Bananas are often mistakenly identified as trees, but they are actually herbs. They grow from rhizomes, which are underground horizontal stems coming from the mother plant that shoot up suckers. These suckers produce new banana plants. Bananas are not difficult to grow outdoors, but require certain climate conditions. Knowledge of these conditions and how to create the right environment for the plant will help you produce a healthy banana plant.
Make sure that your climate supports banana plants. Bananas like a mean temperature of 80 degrees Fahrenheit. Growth slows at 60 degrees Fahrenheit and stops at 50 degrees Fahrenheit. A frost will kill leaves, and temperatures below freezing will kill the plant in the ground.
Choose an area with full sun and deep, well-drained soil in which to plant your banana. Bananas are susceptible to both wind and cold damage so you should choose a protected area. The south or southeast side of a building will provide the best protection and sunlight combination.
Prepare the area for the banana plant. Dig nine to 12 inches into the ground with a spade, breaking up clumps of dirt and removing any stones. Mix a layer of organic compost into the soil to increase soil nutrients for the plant.

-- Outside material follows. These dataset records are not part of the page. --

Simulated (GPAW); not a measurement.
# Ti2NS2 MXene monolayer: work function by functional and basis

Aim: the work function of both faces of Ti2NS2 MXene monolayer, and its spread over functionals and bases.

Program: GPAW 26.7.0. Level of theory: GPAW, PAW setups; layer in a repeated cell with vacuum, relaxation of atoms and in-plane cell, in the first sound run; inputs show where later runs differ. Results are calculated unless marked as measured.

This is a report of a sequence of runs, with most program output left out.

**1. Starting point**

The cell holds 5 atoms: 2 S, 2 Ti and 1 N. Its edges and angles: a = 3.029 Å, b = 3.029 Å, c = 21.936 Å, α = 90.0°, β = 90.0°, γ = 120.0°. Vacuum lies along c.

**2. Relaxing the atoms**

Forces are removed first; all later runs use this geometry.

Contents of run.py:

Plant the banana plant on the prepared site. If you purchased a container plant, plant the banana so that the top of the root ball is even with soil level. Plant suckers at the same depth they were growing originally. Space multiple bananas eight to 10 feet apart for fruit production and two to three feet apart for decoration.
Water the banana plant deeply after planting. Place a two- to six-inch layer of mulch around the banana plant. This will keep down weeds and hold moisture for the plant. Weeds will compete with the banana plant for moisture and nutrients and will decrease fruit production.